Wanna Know the Best Hiring Plan? Google it
It’s the wild west out there these days in HiringLand. A surfeit of talent, a paucity of broad-based professional need, an increasing call for extremely specialized skillsets. And on.
As such, it behoves us all to stay alive to those hiring scenarios that work, however unconventional or apparently unique from our own situations they might be.
Enter Google, and its unique methodology for ensuring its employment rosters are packed with creative, dedicated and entirely appropriate staffers.
Herewith, four Google hiring secrets to get you started:
The culture piece
Chris Hodgson, sector lead for multi-channel solutions with Google Canada, chalks his organization’s hiring wins up to its culture. “Smart creatives don’t care about money; they care about making a difference…. We created passion that people wanted to be a part of and slogans that embodied that culture, like comfortably uncomfortable.”
The hiring players
At Google, the hiring manager is only one of four decisionmakers in a committee vetting potential hires. Any member of the group can veto a pick — even if the manager wants them.
The structured interview
According to the results of a meta-analysis of 85 years of research on job assessments’ ability to predict performance published in 1998, unstructured job interviews are pretty bad at forecasting how someone would perform once hired.

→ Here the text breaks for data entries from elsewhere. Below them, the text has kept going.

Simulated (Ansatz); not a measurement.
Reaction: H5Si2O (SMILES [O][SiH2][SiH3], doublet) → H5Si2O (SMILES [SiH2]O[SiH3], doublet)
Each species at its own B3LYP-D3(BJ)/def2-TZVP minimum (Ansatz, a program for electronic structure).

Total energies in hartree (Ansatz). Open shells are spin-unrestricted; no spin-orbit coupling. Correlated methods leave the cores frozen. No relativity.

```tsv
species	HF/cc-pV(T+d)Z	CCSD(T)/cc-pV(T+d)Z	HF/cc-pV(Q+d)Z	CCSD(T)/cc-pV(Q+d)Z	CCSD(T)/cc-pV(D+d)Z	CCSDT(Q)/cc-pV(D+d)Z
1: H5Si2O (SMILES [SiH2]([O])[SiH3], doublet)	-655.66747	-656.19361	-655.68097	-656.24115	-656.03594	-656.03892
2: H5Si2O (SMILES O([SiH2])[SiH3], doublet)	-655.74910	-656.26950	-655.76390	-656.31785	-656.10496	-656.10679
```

The best predictor? A work sample test that replicates an on-the-job assignment. Next best are tests of general cognitive ability with defined right and wrong answers, and behavioural and situational structured interviews, where candidates are asked a consistent set of questions with clear criteria to assess the quality of their responses.
At Google, though, hiring teams swear by a system that employs combinations of assessment techniques.
The power of the cross-functional interviewer
Google invites someone with little or no connection to the group for which the candidate is interviewing to sit in on the hiring process. In this way, the company enjoys exposure to an impartial assessment from someone who probably has scant interest in a particular job being filled, but is keen to keep the organization’s overall quality of hiring high.